And it's a wrap!
Expectations can be a killer. I should know; I think I might just have a black belt. But strangely enough I started this adventure with surprisingly few expectations. Sure I expected to travel to these destinations and stay in these places, but apart from that I had unusually few plans (for me at least). And of course, at the beginning of the year, as I was planning the North American trip, I had absolutely no expectation of also heading to London to see Kate Bush.

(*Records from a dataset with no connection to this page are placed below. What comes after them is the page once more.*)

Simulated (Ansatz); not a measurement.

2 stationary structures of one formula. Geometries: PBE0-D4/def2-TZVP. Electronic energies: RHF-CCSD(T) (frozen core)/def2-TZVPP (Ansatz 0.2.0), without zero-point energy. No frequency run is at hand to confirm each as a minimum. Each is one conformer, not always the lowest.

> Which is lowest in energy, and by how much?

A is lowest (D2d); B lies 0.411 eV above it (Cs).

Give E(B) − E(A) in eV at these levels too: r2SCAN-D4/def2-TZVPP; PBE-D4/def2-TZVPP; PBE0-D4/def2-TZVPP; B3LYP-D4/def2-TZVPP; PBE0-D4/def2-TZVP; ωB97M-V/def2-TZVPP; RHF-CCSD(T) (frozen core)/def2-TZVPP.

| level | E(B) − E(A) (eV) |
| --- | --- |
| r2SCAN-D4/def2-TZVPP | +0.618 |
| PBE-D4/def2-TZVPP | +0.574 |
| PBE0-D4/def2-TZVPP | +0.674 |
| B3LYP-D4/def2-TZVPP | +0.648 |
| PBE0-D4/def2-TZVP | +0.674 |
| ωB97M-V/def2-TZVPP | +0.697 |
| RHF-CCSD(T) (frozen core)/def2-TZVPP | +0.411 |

If anything, as the trips got closer, my expectations became more and more centred around what might go wrong; Icelandic volcanoes, conflict in Europe over the Ukraine, terrorists, Hong Kong unrest, Ebola … I know it's very narcissistic of me to focus these potential tragedies on my little life, but at more than one stage I was close to convinced that the bottom was about to drop out of one or the other of the trips. I don't think I let go of the last of these fears until I boarded the train from Washington DC to New York. The fact that I made it through is a lesson I must hold on to.
So, in that light, how do I feel now that I'm back home? I feel utterly satisfied and hugely fortunate. Of the entire experience I can only think of one thing I would definitely do differently: I would have spent an extra day in Washington DC rather than Toronto. There are other things I had considered, like fitting in some night life or making more effort to be social, but I'm comfortable acknowledging my limitations and accepting that I always did what I wanted or felt capable of doing at the time.
I did have some doubt midway through though. In Toronto I briefly wondered if taking this trip on my own had been a mistake. All practicalities aside, once or twice I could even have happily just come home. Luckily those thoughts disappeared when I reached DC and they never surfaced again.
It was weird waiting in Hong Kong airport to come home. As I ate my ramen and sipped my frozen beer (yes, the head was actually intentionally partly frozen), I reflected on how differently I felt between the trip out and the trip back. I remember feeling a lot more anxious before; I was scared of the unknown and, to be completely honest, not even 100% sure the trip was still such a good idea. I feel much more relaxed, certain and fulfilled now. And sitting in the same spot 4 weeks later it would be easy to dismiss the intervening time as a dream. But what I learnt from going to Europe back in 2010 is that travel leaves a lasting impression and a lasting legacy. Now the last 2 months have become part of those impressions and that legacy. One thing's for sure, after spending most of 2014 either planning or looking forward to these adventures, it's going to be strange not having them on my horizon anymore.
And now it's over what have been the highlights of the last 2 months? Without doubt New York was the standout of the North American trip and easily justified making the journey all on its own. And then of course there's Kate Bush … well anyone should know how I feel about that one.
But just to be specific I've compiled my top 10 for my travel adventures this year, in no particular order:
- Seeing Kate Bush live, from the 2nd row
- The Empire State Building by day
- The Empire State Building by night
- Stanley Park, Vancouver
- The Canadian, Vancouver to Toronto and all the amazing landscape in between
- The Guggenheim, New York
- Circumnavigating Manhattan by boat
- The 9/11 Memorial
- Waking up to the New York skyline 12 mornings in a row
- Being able to spend some more time in London, STILL my favourite city
I know some people have been following this blog. I hope you've enjoyed reading it as much as I've enjoyed writing it, but at the end of the day this blog has been for me. My way of sharing these moments with the Ian of the future, when recollection of the smaller details gets harder and how I actually felt at the time begins to fade.
This will be the final post for this blog. But I do have another ongoing blog on the futurismgrey website; I had plenty of time to reflect while away and have a mountain of material that's bound to inspire something sooner or later. And when it does, that's where I'll post it.